Tuesday, October 9, 2012

Feels Like Home To Me...



The heavy summer sun blocking curtains have come down and the light of the day can now fill the house. All the furniture that once was a light color has been spray painted a dark walnut. The smell of sweet cinnamon pumpkin fills the air, there are a few pumpkins scattered around the house, fall placemats are on the table. The house remodeling is finished and everything is put back in its place and it feels…it feels…GOOD. Hope this feeling lasts the rest of my life; feels like home to me…
As difficult as it is to see the house we built with our kids change, it is feeling very good to me. I still remember picking the tile and carpet for our first ever house we built from the ground up. It was quite a major accomplishment in our lives. For the first time ever we would have three full bathrooms and our master bedroom would be more like a master suite. Our first house had Bill’s clothes in Heather’s closet and mine in Wendy’s. We had never had our own private bathroom either. I remember coming on a weekly basis to see the progress. At times it seemed like there was none. I remember our first night in the house where we learned our heat did not work and we had no blinds or shaded for the windows. (Bare windows allow LOTS of light in) Hope this feeling lasts the rest of my life; feels like home to me…

Our first remodeling job was the hall bathroom right before Heather’s graduation. The toilet had leaked, but we didn’t know that, and ruined the floor all the way under the bathtub. Because of the weakened floor the tub actually popped a piece of porcelain off the bottom of the tub. We just thought the tub needed to be replaced. Famous last words!! The actual plywood floor, the tub and the entire bathroom flooring had to be replaced. Of course this called for an entire repainting and new shower curtain for the new bathroom. It was such a good feeling to have a new bathroom and new flooring. Hope this feeling lasts the rest of my life; feels like home to me…
My home growing up was in terrible shambles. It was a piece mill house to begin with and my step mother was not a house keeper. My parents never had the money to do anything. My Daddy worked odd jobs and always seemed to get sick and then get fired. The house needed new flooring, new plumbing, new heating, new bathroom so basically gutted and started over. My Daddy died and never saw this happen. My step mother sold the house and moved into her mother house after she died. When I went to see the house the last time someone had purchased it and totally remodeled the house inside and out. I so desperately wanted to go knock on the door and ask if I could see the changes. But chickened out. If I ever get back to Farmington again, I will go this time and knock on the door. My house was special, it even had a bomb shelter in the garage. Yes, a cement walled and metal door bomb shelter. It felt like home to me, It felt like I was all the way back where I belong…

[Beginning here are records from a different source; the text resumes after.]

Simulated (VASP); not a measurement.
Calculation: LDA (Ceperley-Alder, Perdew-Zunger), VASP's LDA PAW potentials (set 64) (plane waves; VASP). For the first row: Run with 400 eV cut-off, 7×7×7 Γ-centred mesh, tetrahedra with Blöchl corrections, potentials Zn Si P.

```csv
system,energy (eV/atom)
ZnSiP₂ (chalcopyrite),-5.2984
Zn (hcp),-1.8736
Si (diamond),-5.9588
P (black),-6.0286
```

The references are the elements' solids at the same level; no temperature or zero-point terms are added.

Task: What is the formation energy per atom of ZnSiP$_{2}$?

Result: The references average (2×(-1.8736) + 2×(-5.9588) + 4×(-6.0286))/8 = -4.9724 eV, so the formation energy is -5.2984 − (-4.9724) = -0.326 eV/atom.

The bathroom remodeling job was in May 2005 and nearly 7 years later I called Tempe Dzign Center to see if I could get the same vinyl flooring for our master bathroom as in the hall bathroom. They had done such a good before I knew I wanted to use them again. As luck would have it the same wood looking vinyl flooring was still available. So we began the first portion of flooring to be replaced in our house. Our master bathroom went from carpet to wonderful vinyl flooring and a new toilet. It really changed the look and feel of the bathroom and is wonderful. But the real reason was to replace our toilet. It has never flushed right and so with a new toilet came the new flooring. Hope this feeling lasts the rest of my life; feels like home to me…
Carpeting and stairs never go together and our house was no different. After nearly 19 years of carpeted stairs they needed a change. When Tempe Dzign came to do our bathroom flooring I had them measure the hallway and the stairs. Of course the stairs are nearly the most expensive part to floor in the entire house. I wanted laminate so that we would not have to replace the carpet again. The hallway was long with many difficult cuts and angles. Our installer Daniel was a perfectionist and did a beyond fantastic job with the install. It really changed the look of the entire upstairs. Hope this feeling lasts the rest of my life; feels like home to me…

Our house in Minnesota was a lot of work. All the flooring had to be ripped up and new put in. Hint, don’t put real hardwood floors in a house in Minnesota with all the snow and ice. It really doesn’t work well. Not only was the flooring a nightmare but Jenn and Heather’s rooms had to have the sheet rock ripped out and new put in. Wallpaper from the living room and entire 2-story entryway had to be torn off as well. This left holes in the walls that had to be repaired and sanded. It was several weeks of work. But I really loved my “country” home. It felt like home to me, felt like I was all the way back where I belong…
For the house that we built here in Arizona we put tile flooring in thinking that it would last forever. Well it did last nearly 19 years but it had cracks and breaks in it that we were not expecting. Not sure if it was cheap tile, poor installation or just what caused the cracks and breaks in the tile, but it was outdated and needed to go. Taking out tile is a very very messy job. We found a tile removal place that does this with no dirt or dust anywhere in your house. Yes, it truly worked. The tile was torn out and the floor smoothed for the laminate to be laid down. The days of the house being torn up was worth every minute of it. I LOVE LOVE LOVE the new look and feel of the house. It changed the entire look of the house and made it more warm and modern feeling.  Carpeting will be next but for now I am getting used to the beautiful new look of my flooring. If feels like home to me, it feels like home to me. It feels like I’m all the way back where I belong…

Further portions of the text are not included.